The Firing Line Forums

Go Back   The Firing Line Forums > The Skunkworks > Handloading, Reloading, and Bullet Casting

Reply
 
Thread Tools
Old May 3, 2000, 11:07 PM   #1
Steve Smith
Senior Member
 
Join Date: December 9, 1999
Posts: 4,131
As many of you know, I'm just starting to reload. I loaded 100 rounds of LSWCs (.452"), 50 of them to 1.246" OAL, and 50 to 1.255" OAL. Both fed great. However, 9 of them did not go completely into battery (about 1/8" out of battery)and therefore were not fired. I took all them home, and just measured them. All my good-cycling rounds measure .472" at the thickest point, but the ones that don't go into battery measure around .476". It did not seem to matter which batch they were in. Since these rounds were in the middle of my batch, and the rounds on each side of them were fine, I don't think that any of my dies messed up. Now, it is possible that since I'm new, I was a little jerky operating the press. Could that have done it? Also, I'm battling a primer feed problem (location of shell plate during priming action) so something might have happened to another case while I was removing a bum case. I need a little help here. If you were doing it, what would cause the "bulged" cases?
Steve Smith is offline  
Old May 3, 2000, 11:39 PM   #2
killer45auto
Senior Member
 
Join Date: February 7, 2000
Posts: 173
One thing that comes to mind is you might have your crimp set to tight, which can cause this or not fully sizing the brass before you use it!

killer45auto
killer45auto is offline  
Old May 3, 2000, 11:52 PM   #3
Steve Smith
Senior Member
 
Join Date: December 9, 1999
Posts: 4,131
killer, The sizing die is going all the way down, and seems to be doing a great job. I'll keep my eye on the crimp. Too tight, eh? How does that happen?
Steve Smith is offline  
Old May 4, 2000, 12:01 PM   #4
Robert the41MagFan
Senior Member
 
Join Date: November 18, 1999
Posts: 1,233
Is the new brass? Same lot? Once fired brass has a tendency to vary the AOL. Also, a uneven stroke of the lever will do the same. The bulging, as stated before, is caused by too much pressure when crimping or not resizing properly. Not enough bell to allow the bullet to enter the case properly will do the same. A finished product should measure .470" at the mouth, under .470" at the belly and .472" at the very tail of the case.
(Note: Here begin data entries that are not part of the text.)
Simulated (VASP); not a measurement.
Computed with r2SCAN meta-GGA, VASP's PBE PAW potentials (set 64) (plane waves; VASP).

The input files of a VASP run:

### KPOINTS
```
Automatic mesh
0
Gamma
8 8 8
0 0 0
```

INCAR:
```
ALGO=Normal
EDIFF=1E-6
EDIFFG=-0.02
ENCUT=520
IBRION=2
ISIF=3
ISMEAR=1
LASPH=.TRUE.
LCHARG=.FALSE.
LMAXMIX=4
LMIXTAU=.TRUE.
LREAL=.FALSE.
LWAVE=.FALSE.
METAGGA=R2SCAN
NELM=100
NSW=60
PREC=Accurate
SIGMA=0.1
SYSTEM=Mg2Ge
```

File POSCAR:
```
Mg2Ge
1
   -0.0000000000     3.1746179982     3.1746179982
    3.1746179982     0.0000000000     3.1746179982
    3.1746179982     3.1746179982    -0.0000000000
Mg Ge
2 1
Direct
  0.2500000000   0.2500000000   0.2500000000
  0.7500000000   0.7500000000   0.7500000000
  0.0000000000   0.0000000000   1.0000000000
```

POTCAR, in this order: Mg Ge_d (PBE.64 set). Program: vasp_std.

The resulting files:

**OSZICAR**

You can try to run the bullets through the press twice. Once to install the bullet, the other to crimp only. Start with only a 1/4 turn to crimp.

Robert
Robert the41MagFan is offline  
Old May 4, 2000, 02:25 PM   #5
Steve Smith
Senior Member
 
Join Date: December 9, 1999
Posts: 4,131
Figured it out!!! All the cases that were oversized were Americcan Ammo (the REALLY cheap stuff) and all the ones that are right are Speer and Federal!
Steve Smith is offline  
Old May 4, 2000, 10:00 PM   #6
Banzai
Senior Member
 
Join Date: January 29, 2000
Posts: 275
Frontsight, you've hit the reason for sorting brass before reloading right on the headstamp!!!

Tom

------------------
A "Miss" is the ultimate overpenetration!
You can never be too rich, too skinny, or too well armed!
Banzai is offline  
Old May 4, 2000, 10:40 PM   #7
Steve Smith
Senior Member
 
Join Date: December 9, 1999
Posts: 4,131
Next related question: All the others (Speer, Federal, UMC) all had the same dimensions and all operate correctly. I am NOT after extreme accuracy. Do I still have to sort by headstamp?
Steve Smith is offline  
Old May 4, 2000, 10:52 PM   #8
Mal H
Staff
 
Join Date: March 20, 1999
Location: Somewhere in the woods of Northern Virginia
Posts: 14,482
Not really. Just be aware that all casings are not made equal. Some have thicker walls than others. This causes a smaller case capacity so pressures can be higher, all other factors being equal. So if you start pushing the envelope with your loads (especially rifle cartridges) you might create an over pressure round with one headstamp when it was within specs for another.
Mal H is offline  
Old May 4, 2000, 11:08 PM   #9
char923
Senior Member
 
Join Date: February 18, 2000
Location: Anchorage AK
Posts: 237
You should sort by headstamp, some company have thicker webing and it will pressure.
char923 is offline  
Old May 5, 2000, 08:45 PM   #10
Josh
Member
 
Join Date: January 31, 1999
Posts: 77
Frontsight,
I have loaded nothing but 45 ACP since 1972 so I have a little expierence here. You do not have to sort by headstamp fot the 1911.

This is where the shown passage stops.